An astonishing piece of political journalism appeared in Tuesday's Washington Post. Not astonishing for the scoop or hard work it evinced, although the reporter, Jason Horowitz, is a very good one. Astonishing for how it may have gotten into the paper in the first place. For what it says about the feuds within the Obama administration. And most of all for what it tells us about how wisdom is defined in this town.<...>
So I can't say that Emanuel planted it. But like the Milbank column, it has little scoops that seem to come either from Emanuel or people in his corner.
The gist of the piece: Emanuel understands Washington, and the rest of the White House people, including Obama himself, do not. Rahm knew how to deal with Congress. Rahm understood that trying to close Gitmo was lightning in a bottle.
He saw that giving Khalid Sheikh Mohammed a civilian trial would unleash political fury. He wanted a smaller and more passable health bill and urged the ditching of the public option. And – this one is new, as far as I know – he happily chipped the stimulus down by $100 million at Olympia Snowe's insistence.
So here's the real import of all of this. The implicit message of this piece, from the headline on down, is that these Emanuel positions represent reason, common sense, wise judgment. Axelrod and the others are a bunch of lightweight dreamers.
Well, maybe. As I said when I discussed the Milbank piece, I do think that presidents need to surround themselves with people who aren't intensely personally loyal and who can exercise independent judgment.
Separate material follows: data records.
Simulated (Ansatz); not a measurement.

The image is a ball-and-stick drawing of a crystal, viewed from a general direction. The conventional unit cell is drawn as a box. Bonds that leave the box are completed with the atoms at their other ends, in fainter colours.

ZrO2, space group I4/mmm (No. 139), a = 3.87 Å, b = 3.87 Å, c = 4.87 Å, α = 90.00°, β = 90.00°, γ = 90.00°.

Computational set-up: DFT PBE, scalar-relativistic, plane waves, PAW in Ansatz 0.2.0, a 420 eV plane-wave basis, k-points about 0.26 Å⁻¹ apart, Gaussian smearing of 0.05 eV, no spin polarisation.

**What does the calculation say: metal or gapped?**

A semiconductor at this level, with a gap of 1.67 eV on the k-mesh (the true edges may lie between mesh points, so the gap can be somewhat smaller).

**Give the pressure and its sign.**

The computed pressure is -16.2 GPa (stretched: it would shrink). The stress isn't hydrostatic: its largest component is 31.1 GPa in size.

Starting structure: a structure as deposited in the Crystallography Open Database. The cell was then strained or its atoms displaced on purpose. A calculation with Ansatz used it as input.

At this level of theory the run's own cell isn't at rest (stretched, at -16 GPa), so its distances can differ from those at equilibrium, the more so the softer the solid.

And yet: you can call trying to close Gitmo and pass a major healthcare overhaul dreaming. But you can also call them fulfilling campaign promises. Trying to keep campaign promises isn't really a bad thing. Isn't it one of the constant complaints about politicians that they promise things and never deliver. Furthermore, substantively, most economists agreed that the stimulus was too small. So why was making it even smaller the better part of wisdom?<...>
Obama needs an Emanuel-like figure around him. And he needs operate within political limits, at times. But at other times, he needs to do the right thing and not worry about what Lindsey Graham is going to say. Leaks like those in this article establish a narrative in which the right thing is by definition the naïve thing. That may be good for a certain category of Washington conventional-wisdom arbiter, but it isn't good for the country.